I don't believe in balance. Perhaps I should say, I don't believe in the pursuit of balance. Life is messy, chaotic, busy, full of rich experiences, fantastic conversations, opportunities, people, places to see. I want to use my time in ways that fuel, excite, and recharge me. This means that there are times when my focus and my energy is going to be devoted to one aspect of my life more than others. Whenever we juggle a lot of things, various roles, and projects, the advice we get from one another, and from society is: balance. “You have to find a balance,” people say whether they’re talking about motherhood, professional life, dating, family, hobbies, teaching, research etc. I completely understand that if all of your energy and time is going into work that other areas of your life suffer, and that sometimes we tend to define ourselves by our career, that we feel pressure to succeed in one area more than others. I see the danger in that, certainly.

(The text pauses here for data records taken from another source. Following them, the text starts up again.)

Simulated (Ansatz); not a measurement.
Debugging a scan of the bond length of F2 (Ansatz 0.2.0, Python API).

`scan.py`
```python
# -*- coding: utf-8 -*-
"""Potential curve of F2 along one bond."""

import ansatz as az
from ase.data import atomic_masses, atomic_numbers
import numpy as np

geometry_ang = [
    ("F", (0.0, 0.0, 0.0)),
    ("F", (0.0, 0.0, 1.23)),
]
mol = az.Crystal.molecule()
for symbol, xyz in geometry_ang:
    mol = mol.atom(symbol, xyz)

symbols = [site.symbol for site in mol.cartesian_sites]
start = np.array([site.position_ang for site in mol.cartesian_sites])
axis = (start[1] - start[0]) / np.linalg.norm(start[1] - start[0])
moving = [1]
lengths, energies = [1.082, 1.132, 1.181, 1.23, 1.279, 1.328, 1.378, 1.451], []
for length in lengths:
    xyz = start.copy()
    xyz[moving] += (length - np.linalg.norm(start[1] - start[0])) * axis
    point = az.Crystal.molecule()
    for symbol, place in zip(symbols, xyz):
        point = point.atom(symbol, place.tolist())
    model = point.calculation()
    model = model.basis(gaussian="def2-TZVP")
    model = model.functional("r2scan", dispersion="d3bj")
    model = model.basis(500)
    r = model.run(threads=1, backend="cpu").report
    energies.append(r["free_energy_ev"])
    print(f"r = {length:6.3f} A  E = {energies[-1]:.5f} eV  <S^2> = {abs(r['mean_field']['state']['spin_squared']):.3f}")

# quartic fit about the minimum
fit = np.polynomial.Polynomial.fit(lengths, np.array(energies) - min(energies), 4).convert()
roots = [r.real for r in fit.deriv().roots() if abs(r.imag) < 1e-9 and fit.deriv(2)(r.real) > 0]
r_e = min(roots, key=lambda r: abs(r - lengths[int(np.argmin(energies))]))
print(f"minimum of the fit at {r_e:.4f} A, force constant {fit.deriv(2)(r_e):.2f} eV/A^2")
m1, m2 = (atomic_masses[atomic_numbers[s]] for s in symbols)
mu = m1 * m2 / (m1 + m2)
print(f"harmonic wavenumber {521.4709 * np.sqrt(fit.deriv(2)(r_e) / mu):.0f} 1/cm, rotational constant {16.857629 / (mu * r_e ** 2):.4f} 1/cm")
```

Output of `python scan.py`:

My brother is one of the most ambitious people I know. He isn't happy if he isn't working on a project and he pushes himself and those who work with him to an incredibly high standard. But he told me last year that he doesn't want to wake up one day and wonder where his life with, or regret not spending enough time with his daughter and wife and family. He has to make a conscious choice to relax, to schedule time off, to resist the pull of work, and doing. I can see this as a recognition for the need to balance out his work life with other pursuits. And in this way, I get the importance of balance as a concept, a reminder that there isn't just one thing for us to pay attention to, or one place to find joy.

What I resist about balance is the idea that I SHOULD find balance, that to be happy, or successful I have to achieve a kind of equilibrium among all of the various things and people that require my attention.

The pursuit of balance is dangerous, because it implies that balance is in some way inherently positive and therefore, not having balance is somehow bad. I think this is particularly troublesome for women who have been told that you can have it all: career AND family. It isn't that I don't think this is achievable to raise a family and work outside the home, but the pressure to be successful in more than one arena can be overwhelming; it can feel constricting to people who perhaps want to choose not to have children or choose not to work, or do non-profit or volunteer work, or anything that runs counter to traditional concepts of career success look like. I also think this is changing a bit, slowly, as entrepreneurial efforts by women are being recognized. But like anything, sometimes it takes the larger culture a while to catch up. Until then, it seems, we have to constantly battle expectations, our own included.

In my world, my life, balance is unrealistic. I embrace the pie chart, a way to divide my time. I don't want to feel guilty or unsuccessful if laundry isn't done or my kitchen floor hasn't been mopped. There are times when I feel like I am getting things done just in time, that I'm barely hanging on, and that way too much is up in the air. I think it's important to be aware of what you're taking on, which parts of your life are going to require a smaller sliver when a new project or opportunity comes along. The metaphor or perhaps even literal pie chart can show you what takes up most of your time,and which areas in your life are being ignored or regulated to smaller pieces.

You could also think of it like the usage limits on your phone or electronic device. There's only so much space in your mind, in your heart, in your day. Be honest about the time you can devote to the things you do, and realize prioritizing is about making choices, but it's not about balance.

Screw balance. Embrace the pie chart.